Annie and I recently went to Alsop and Walker to learn more about their business and to see some cheese being made! We took the train on Thursday night and stayed overnight ready for an early start in the morning.
We started the morning just after 7am at Plumpton College where Arthur and his team make most of their hard cheeses - they have use of the college’s facilities in exchange for Arthur teaching the students a few times a month. He makes a few of his cheeses especially for Plumpton including Woodside Red which was one of the cheeses we saw in production.
Our day started with tasting each of the cheeses he produces, including Mayfield Swiss and Lord London and stories about each, such as that Lord London was originally created for the 2012 Olympics.
The Mayfield Make:
It is made using 2300 litres of milk which turn into only 14 cheeses!
The starter cultures and rennet are added to the warm, pasteurised milk and left to set for around half an hour. The set of the gel is then tested by running a knife through the curd and seeing how it lifts up and how well it holds its shape.
The curds are then cut using a set of wires attached to arms that rotate over the vat for about 15 minutes.
Reece testing if the curds were ready to mould
After the curds are cut, they drain out about 20% of the whey and replace it with hot water to wash the curds, raising the temperature of the vat to about 30 degrees Celsius.
Annie using hot water to heat Woodside Red curds
Curd washing started in the Alps as a way to heat the curds without setting fire to the wooden vats they originally used. It was traditionally done to lower acidity and improve the texture of the finished cheese.
After the curd has been washed, they then move it over to one side of the vat using a metal barrier and drain off enough whey so that the curds start to become visible.

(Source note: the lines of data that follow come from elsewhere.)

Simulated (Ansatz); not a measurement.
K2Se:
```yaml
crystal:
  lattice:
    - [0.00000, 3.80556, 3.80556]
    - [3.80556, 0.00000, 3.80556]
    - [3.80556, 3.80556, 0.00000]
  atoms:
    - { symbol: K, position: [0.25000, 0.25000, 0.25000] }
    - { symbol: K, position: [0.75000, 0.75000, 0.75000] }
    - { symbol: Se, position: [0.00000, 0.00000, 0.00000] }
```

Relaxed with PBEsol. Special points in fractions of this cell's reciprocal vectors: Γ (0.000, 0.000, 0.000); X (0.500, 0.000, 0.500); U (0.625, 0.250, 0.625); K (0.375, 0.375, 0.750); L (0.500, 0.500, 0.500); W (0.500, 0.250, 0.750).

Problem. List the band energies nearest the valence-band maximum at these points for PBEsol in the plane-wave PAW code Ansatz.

The curds are then moved into the moulds and pressed. They weigh about 30kg each at this point. After an hour and a half of gentle pressure the cheeses are flipped and returned to the press for a further 90 minutes.
The cheeses are then floated in a brine solution for 3 days while their pH drops before being moved to the maturing rooms and aged for 5-6 months.
Mayfield on the right, Farmhouse on the left
A product that Arthur is currently developing, is butter made using the leftover whey. Cream is separated from the whey using a centrifuge. There’s about a 1% yield and it took over an hour to create the cream needed for the four blocks of butter we made! If they scale up the process, they will be using a centrifuge with a much larger capacity. The resulting butter was very creamy and delicious but very labour intensive!
Whey being set aside for butter
Our day ended with a tour of the facilities at Five Ashes - the company’s original site - bought from a friend who used to make cheese there but decided to move back to South Africa for some warmth! Five Ashes comprises a series of barns, one for making the soft and blue cheeses, two for maturing / cold rooms and the other an office and staff area.
We had a great time with Arthur and his team and found the whole day fascinating.